Victoria's Capital Regional District has been embarking on an ambitious quest to create what it is calling a Sea to Sea Green Blue Belt, a corridor of protected green space from Saanich Inlet in the east to Juan de Fuca Strait in the west. The job was already partially done thanks to Goldstream Provincial Park and the Greater Victoria Water Supply Area, but the Sea to Sea Regional Park Reserve adds considerably to that, with Sooke Mountain Provincial Park between them and Sooke Hills Regional Park Reserve abutting it to the east. It will eventually have a system of designated hiking, mountain biking and equestrian trails through terrain varying from small pockets of old-growth forest and wetlands to the viewpoints atop Mount Manuel Quimper and along the ridgeline of Monument Mountain. Most of the trails currently existing can be reached from Harbour View Road off Sooke Road. A few are shown in the detail map on page xx that extend as far as Grass Lake, but check online resources for additions if you wish to travel farther afield.

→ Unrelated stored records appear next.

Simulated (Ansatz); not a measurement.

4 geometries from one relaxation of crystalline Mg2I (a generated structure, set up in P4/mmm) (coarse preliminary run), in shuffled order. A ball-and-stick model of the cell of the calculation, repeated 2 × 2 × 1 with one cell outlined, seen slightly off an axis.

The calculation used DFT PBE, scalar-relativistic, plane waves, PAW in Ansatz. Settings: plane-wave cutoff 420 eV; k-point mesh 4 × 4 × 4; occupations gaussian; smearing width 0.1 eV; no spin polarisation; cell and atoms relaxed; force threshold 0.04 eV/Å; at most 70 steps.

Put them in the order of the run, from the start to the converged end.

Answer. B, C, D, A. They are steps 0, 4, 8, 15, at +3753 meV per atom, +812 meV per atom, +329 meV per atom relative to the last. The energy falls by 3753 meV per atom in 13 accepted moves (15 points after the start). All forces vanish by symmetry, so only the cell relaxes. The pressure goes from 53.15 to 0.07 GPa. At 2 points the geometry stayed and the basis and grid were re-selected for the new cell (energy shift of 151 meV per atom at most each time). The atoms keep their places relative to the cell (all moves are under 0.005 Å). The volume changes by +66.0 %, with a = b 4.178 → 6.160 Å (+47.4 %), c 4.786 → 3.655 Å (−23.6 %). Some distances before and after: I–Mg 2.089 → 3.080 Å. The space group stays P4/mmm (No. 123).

Sooke Mountain Provincial Park: This is an undeveloped park and one of the earliest created on Vancouver Island, in 1928. It has rocky hills, forests, lakes and potential for recreation, including hiking, fishing and horseback riding, but with no maintained facilities. Mountain bikers can use the multitude of trails in the neighbouring Sea to Sea Regional Park Reserve. Backcountry wilderness camping is permitted year-round within the provincial park.
Sooke Hills Wilderness Park Reserve: This huge wilderness reserve protects a vast portion of the Sooke Hills between Saanich Inlet and Sooke Basin. The reserve protects 4,103 hectares and is the largest park in the region. It is a true wilderness park: no access is allowed, as it is a buffer for the Greater Victoria water supply. But wait! Read on.
Sooke Hills Wilderness Trail: The challenge was how to connect Victoria to the rest of Vancouver Island as part of the Trans Canada Trail as the only existing route, the major highway that is the Malahat Drive, was sorely unsuited to trail use. The logical solution was to use the reserve land to the west, which meant violating their restriction of no access to protect the Victoria water supply. In the end it was agreed that hikers probably aren't a threat after all, so the decision was made to create the 13-km Sooke Hills Wilderness Trail as part of the Trans Canada Trail, thereby connecting the Galloping Goose Regional Trail to the Cowichan Valley Trail.
Mount Wells: This 123-hectare park is part of the lower east side side of the blue belt known for its spring wildflower displays and a few unusual residents, such as alligator lizards, which you may see sunning on the rocks on a warm day. The main feature is a steep but short (20-minute) 1.3-km trail leading from the parking lot to the summit of Mount Wells (352 metres). It crosses through Douglas-fir and arbutus forests to a wonderfully scenic viewpoint atop the rock bluff and meadow summit. Other casual trails criss-cross the area. Rock climbing is possible on the mount’s west face. The trail access is off Humpback Road.